The reasons relating to the defence of necessity

  1. As the ground of appeal against conviction relates solely to the defence of necessity, I propose to extract those passages of her Honour’s reasons which demonstrate why her Honour found that the defence of necessity had been excluded:

“38.    The elements required to establish necessity were detailed in the Victorian case of Loughnan, (which also involved a prison escape) as follows,

1.    The criminal act must have been done only in order to avoid certain consequences which would have inflicted irreparable evil upon the accused or upon others whom he was bound to protect. As an aside it was noted there was no need to discuss the limits of the damage inflicted as the case concerned the irreparable evil of the threat of death and ‘If the law recognises the defence of necessity in any case it must surely do so when the consequences are the possible death of the accused’,

2.    The threat must be immediate and

3.    The response must be proportionate i.e. a reasonable man in the position of the accused would have considered that he had no alternative to doing what he did to avoid the peril.

39.    The court went on to note the element of immediate peril means the accused must honestly believe on reasonable grounds that he was placed in a situation of imminent peril.

40.    There was no immediate peril faced by any of the accused in this case and it is questionable whether there existed any obligation or duty on them to protect the animals in the charge of Mr Stone. I have no doubt though they felt they had a moral obligation to intervene.

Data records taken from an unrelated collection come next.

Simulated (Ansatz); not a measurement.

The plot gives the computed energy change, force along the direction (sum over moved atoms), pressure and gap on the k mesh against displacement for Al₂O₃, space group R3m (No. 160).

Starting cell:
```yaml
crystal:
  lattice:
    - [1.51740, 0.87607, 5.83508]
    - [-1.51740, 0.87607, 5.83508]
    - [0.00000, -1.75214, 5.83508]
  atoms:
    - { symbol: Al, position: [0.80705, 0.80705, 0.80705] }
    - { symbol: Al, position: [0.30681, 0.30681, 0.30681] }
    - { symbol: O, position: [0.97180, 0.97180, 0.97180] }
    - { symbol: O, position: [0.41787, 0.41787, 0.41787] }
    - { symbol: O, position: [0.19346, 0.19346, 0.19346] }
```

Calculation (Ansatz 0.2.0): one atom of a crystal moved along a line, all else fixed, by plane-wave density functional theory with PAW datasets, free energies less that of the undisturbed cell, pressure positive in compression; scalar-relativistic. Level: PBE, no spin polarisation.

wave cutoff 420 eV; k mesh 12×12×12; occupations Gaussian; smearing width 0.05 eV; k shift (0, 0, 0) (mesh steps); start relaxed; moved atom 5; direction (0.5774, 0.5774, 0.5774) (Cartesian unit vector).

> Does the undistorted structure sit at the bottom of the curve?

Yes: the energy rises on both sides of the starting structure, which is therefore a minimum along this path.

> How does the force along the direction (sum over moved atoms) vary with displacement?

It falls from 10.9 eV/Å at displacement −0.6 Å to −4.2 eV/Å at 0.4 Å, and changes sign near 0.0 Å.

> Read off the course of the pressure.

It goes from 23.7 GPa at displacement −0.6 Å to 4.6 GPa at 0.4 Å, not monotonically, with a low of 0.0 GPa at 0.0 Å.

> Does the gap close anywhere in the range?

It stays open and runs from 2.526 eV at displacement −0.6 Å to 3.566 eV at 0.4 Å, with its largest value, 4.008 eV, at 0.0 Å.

41.    In summary then Loughnan requires an urgent situation of imminent peril to exist in which the accused must honestly believe on reasonable grounds that it is necessary for him or her to do the acts which are alleged to constitute the offence in order to avoid the threatened danger and secondly those acts must not be disproportionate to the threatened danger.

42.    Where the RSPCA had ensured the birds had been provided with sufficient feed and water and the defendants did not enquire of this immediately before they entered or check this after they entered the shed, it cannot be that the situation of imminent peril existed or that the defendant's actions were proportionate.

‘The imminence and seriousness of the threat to which the accused is supposedly responding are important and often critical factual considerations going to the accused belief and the reasonableness of it.’ [fn: Rogers at 545]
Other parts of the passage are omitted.